But while Schindler, a German Industrialist, has been internationally recognised for saving an estimated 1,200 Jews - his story was made into the 1993 film Schindler’s List, directed by Steven Spielberg - the full extent of Fry’s heroic efforts is only now coming to light.
The passenger lists of ships bound for New York from Europe have revealed the true extent of his work with the French Resistance during the Second World War to smuggle Jews out of Nazi occupied territory.
Others who owed him their life to Fry were artists Max Ernst and Andre Breton, the Nobel laureate physiologist Otto Meyerhof, mathematician Jaques Hadamard, and writers Franz Werfel, Hannah Arendt and Heinrich Mann.
A Harvard Classical scholar, who had covered Hitler’s rise to power before the outbreak of war for an American newspaper, Fry returned to New York and dedicated himself to raising funds to help persecuted Jews escape to America.
This month marks the 70th anniversary since Fry first arrived in Marseille as part of the Emergency Rescue Committee (ERC) an independent organization set up by wealthy Americans concerned with the persecution of the Jews.
Fry arrived in the French port with a chequebook and a list of 200 intellectuals deemed at greatest risk from the Gestapo. He spent a year fighting bureaucracy to bring them, their families and several thousand other Jews to start a new life in America.
The list of those he saved has been traced through historical records published on the family history website Ancestry.co.uk.
Annabel Bernhardt from the online archive service said: “Like so many who acted in opposition to the Nazis, Varian Fry is something of a forgotten hero.

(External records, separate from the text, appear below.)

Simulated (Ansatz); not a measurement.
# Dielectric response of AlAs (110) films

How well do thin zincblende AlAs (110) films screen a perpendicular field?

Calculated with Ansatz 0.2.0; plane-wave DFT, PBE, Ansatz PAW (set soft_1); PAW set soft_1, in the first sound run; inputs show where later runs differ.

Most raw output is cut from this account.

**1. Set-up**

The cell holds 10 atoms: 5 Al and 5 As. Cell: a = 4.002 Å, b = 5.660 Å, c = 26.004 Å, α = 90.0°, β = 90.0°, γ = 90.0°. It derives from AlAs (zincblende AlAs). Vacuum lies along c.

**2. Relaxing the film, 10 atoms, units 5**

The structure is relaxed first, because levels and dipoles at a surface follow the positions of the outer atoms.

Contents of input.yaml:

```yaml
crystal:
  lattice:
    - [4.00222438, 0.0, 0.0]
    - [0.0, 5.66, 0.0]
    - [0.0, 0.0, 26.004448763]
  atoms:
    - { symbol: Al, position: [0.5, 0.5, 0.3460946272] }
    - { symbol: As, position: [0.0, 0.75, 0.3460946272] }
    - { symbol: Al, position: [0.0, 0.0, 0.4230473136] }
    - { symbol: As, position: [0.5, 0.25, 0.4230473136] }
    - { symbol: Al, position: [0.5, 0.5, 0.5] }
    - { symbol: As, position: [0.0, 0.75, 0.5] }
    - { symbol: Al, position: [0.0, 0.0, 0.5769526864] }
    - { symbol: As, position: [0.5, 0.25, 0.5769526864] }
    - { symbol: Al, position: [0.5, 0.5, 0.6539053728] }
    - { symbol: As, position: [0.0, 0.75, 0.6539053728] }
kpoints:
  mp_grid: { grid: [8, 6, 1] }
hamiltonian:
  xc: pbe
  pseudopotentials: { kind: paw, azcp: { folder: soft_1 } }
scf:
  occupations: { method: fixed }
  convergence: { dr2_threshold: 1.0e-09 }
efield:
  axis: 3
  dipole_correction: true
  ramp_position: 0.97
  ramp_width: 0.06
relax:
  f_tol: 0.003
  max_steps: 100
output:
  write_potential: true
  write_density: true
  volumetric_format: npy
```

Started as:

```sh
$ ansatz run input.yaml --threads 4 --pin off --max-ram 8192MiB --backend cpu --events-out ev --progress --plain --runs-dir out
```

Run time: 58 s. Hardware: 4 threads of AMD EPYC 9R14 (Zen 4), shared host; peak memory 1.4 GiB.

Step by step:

“Therefore with 70 years having now passed since he started his important work which ultimately saved thousands of lives, it is important to remember him, and also to explore his legacy through historical records.”
Fry, who died in 1967, a month before his 60th birthday, was posthumously named 'Righteous Among Nations’ in 1995 by Yad Vasham, Israel’s Holocaust Memorial, the first American to be awarded the honour reserved for those non-Jews who risked their lives to save Jews from the Nazis.
A documentary film about the time he spent in Marseille is currently in production.